The number of home sales fell 34 percent to 6,146 the lowest number for July in at least three years. The figure was even 15 percent below January, typically a slow month due to the holidays, according to data provided to the Business Journal by HomeData Corp., a Melville, N.Y. company that tracks housing prices nationwide.


At the same time, the countywide median price of homes that sold though 6.8 percent higher than a year ago fell to $550,000 from $555,000 in June. Real estate agents say rising interest rates and lackluster appreciation not only are making prospective buyers cautious, but many now appear to be holding out for bargains, anticipating that nervous sellers may be ready to slash asking prices.


“Nobody wants to make a wrong decision,” said Syd Leibovitch, president of Rodeo Realty’s Paramount Properties Division. “But while the market is flattening, it’s certainly not going down.”


Some real estate professionals anticipate sales will pick up later in the year, once the mortgage market absorbs the impact of successive Federal Reserve rate hikes, and if buyers on the sidelines come to believe that homes are unlikely to see the depreciations of the 1990s recession.


Of course, July’s price drop from the previous month could be temporary such dips in the median price have been seen at least twice in the last 12 months. However, other data suggest the slowdown may not relent.



Slowdown Spreads


Until July, monthly sales volume this year had ranged 17 to 24 percent lower than 2005’s historic levels. But compared to earlier months with scattered pockets of sales declines, parts of nearly every corner of the county saw sales drop by a third or more.
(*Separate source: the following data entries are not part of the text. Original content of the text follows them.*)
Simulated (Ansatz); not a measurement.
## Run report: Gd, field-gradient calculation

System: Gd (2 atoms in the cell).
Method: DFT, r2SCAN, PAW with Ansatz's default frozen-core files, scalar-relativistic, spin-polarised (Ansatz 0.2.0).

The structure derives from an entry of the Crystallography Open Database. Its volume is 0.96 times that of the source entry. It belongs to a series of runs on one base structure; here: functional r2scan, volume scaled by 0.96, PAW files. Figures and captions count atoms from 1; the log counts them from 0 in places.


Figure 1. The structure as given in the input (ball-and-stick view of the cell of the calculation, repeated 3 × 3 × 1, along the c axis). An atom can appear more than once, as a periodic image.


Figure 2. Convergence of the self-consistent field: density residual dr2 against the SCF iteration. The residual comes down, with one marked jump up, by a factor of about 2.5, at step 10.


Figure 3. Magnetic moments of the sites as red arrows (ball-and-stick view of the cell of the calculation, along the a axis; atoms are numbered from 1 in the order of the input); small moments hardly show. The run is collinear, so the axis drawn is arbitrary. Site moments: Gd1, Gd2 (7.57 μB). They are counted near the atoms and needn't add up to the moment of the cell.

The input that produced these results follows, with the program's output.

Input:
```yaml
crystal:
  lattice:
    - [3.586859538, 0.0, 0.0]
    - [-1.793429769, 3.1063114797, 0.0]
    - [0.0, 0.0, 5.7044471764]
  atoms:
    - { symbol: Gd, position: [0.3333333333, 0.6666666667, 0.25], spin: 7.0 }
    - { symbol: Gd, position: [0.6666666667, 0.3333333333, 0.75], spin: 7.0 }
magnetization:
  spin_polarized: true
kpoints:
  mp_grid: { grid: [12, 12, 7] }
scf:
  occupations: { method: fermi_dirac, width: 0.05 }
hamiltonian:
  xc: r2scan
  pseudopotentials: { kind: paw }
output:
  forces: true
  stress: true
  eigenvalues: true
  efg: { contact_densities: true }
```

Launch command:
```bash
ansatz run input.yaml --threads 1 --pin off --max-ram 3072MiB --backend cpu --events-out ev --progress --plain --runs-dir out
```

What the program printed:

Even one of the county’s most desirable suburbs, Calabasas, saw July sales drop 67 percent to 22 homes, with the median price down 7 percent to $1.2 million. Longtime Calabasas Realtor Heidi Adams, who had open houses at two $1 million-plus homes on the last Sunday of the month, said interest rate worries and decreased affordability have amplified her area’s chronically tight inventory to depress sales volume.


Adams, a Coldwell Banker Realtors agent, said a tougher sales market elsewhere in the county also is having an impact. Most of her buyers come from the East San Fernando Valley or the Westside, and when it becomes harder to sell their current home in a more competitive market, it complicates a new purchase in her city.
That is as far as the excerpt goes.